Well, that was an eventful week, wasn’t it?
Chris, Tara, and Matthew wrote guest blogs? You don’t say!
To be quite honest, I was thinking about pre-writing three blogs, or, as is often the case, writing blogs while I’m away on vacation. That always seems easy in advance (“I write three blogs per week, I’m sure I can carve out the time while I’m away!”) but it’s an absolute nightmare once I attempt this in practice.
I’m not sure who on my team first asked the obvious question: “Why don’t we write the blogs while you’re away?” But it was a great question, and one that seemed rhetorical once the question lingered in the air for a few moments.
Chris was up first, naturally. He started to write his while I was away, and as much as he asked me to look it over, I kept telling him, “I don’t want to be a part of this; surprise me!”

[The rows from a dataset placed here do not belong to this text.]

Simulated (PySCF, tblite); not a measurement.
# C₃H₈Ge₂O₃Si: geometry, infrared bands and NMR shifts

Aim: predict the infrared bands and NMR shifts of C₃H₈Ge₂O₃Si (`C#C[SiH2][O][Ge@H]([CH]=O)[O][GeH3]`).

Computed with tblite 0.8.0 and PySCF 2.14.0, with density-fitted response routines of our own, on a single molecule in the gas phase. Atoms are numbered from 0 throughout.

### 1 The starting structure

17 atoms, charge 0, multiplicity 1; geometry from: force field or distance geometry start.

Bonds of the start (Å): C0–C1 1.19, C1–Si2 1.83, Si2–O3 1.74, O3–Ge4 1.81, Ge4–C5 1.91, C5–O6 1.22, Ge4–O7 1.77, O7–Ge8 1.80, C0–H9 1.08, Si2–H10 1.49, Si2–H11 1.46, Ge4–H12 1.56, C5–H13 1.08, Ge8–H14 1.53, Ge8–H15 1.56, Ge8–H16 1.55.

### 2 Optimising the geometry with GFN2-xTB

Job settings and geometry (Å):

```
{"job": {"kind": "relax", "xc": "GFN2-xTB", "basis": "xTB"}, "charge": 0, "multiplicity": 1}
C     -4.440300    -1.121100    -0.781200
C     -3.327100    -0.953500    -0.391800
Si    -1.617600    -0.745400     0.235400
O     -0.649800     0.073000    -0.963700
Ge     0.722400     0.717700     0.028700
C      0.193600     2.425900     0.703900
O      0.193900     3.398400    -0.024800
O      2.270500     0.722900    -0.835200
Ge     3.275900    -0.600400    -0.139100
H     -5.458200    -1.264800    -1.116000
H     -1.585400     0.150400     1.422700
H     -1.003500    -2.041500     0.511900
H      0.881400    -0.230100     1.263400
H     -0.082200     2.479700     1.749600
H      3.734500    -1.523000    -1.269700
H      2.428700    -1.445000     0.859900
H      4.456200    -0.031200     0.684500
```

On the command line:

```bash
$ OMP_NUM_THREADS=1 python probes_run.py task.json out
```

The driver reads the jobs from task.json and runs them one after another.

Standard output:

Matthew agonized about his. “I’m nervous,” he told me over text message, as I watched my daughter and her cousins indoor rock-climb. “What if people rake me over the coals?” I told him that he hasn’t made it in real estate until people hate him, so he should hope that some shade is thrown his way!
And Tara? Poor Tara! The newest member on the team was given a task tantamount to pulling Excalibur’s sword from a rock!
Libertarian had a great idea: why not have my mother write a blog?
Save that for next time. Let’s see what other trips my wife has planned for 2022…
London was amazing. A notable stop in the journey of life, and one which my 5-year-old daughter will remember forever.
For those who don’t care to know the minutiae of my personal life, feel free to skip below to the market update. For those with a sense of adventure, I have a LOT of stories to tell! There are so many good ones, but let me pick one story that perhaps some of you can relate to since it’s about something we all have in common: coffee.
Do Brits have a sense of humour? Apparently not! I agonized about the coffee I’d be forced to drink upon my arrival in London, since I’m hopelessly addicted to Tim Horton’s, and as I recall from 2018, they don’t do “drip coffee.” An Amerciano? Isn’t that just espresso mixed with hot water?
We went out for brunch on our first day and I said to the waitress, “I’m from Canada, and I love terrible coffee!”
She looked at me, straight-faced, and said, “We don’t have terrible coffee here. We only have exceptional coffee.”
Right. Sense of humour, anybody?
My sister-in-law interjected and said, “He’s just kidding, he means he just wants something similar to what he has at home.” She then asked, “Do you have cream?”
The waitress looked aghast! She immediately shot back, “Nay. We don’t have cream!”
Apparently, “cream” in London means “whipped cream.” She assumed that I wanted whipped cream on my coffee.
Lindsay then clarified, “I mean pouring cream,” and you could hear the chuckles from the blokes on the other side of the kitchen counter, watching the obnoxious American attempt to settle into high-class London life.
Once my nieces took their hands away from my mouth and allowed me to speak, I said, “Do you have a really, really, really big coffee? I have one in Canada called an ‘extra large’ but it’s, um, like, really XL, ya know?”
Fast-forward three-and-one-half minutes precisely, and a large cup of coffee magically appeared before me! Twas no joke. Twas an “extra, extra large coffee.”
Armed with a beaker of “pouring cream,” I mixed the brew and the skim white liquid like an alchemist. When it was complete, I turned the cup, left, left, left, left, and then left, and soon realized that there was no handle on the cup, and in fact, they had brought me a BOWL.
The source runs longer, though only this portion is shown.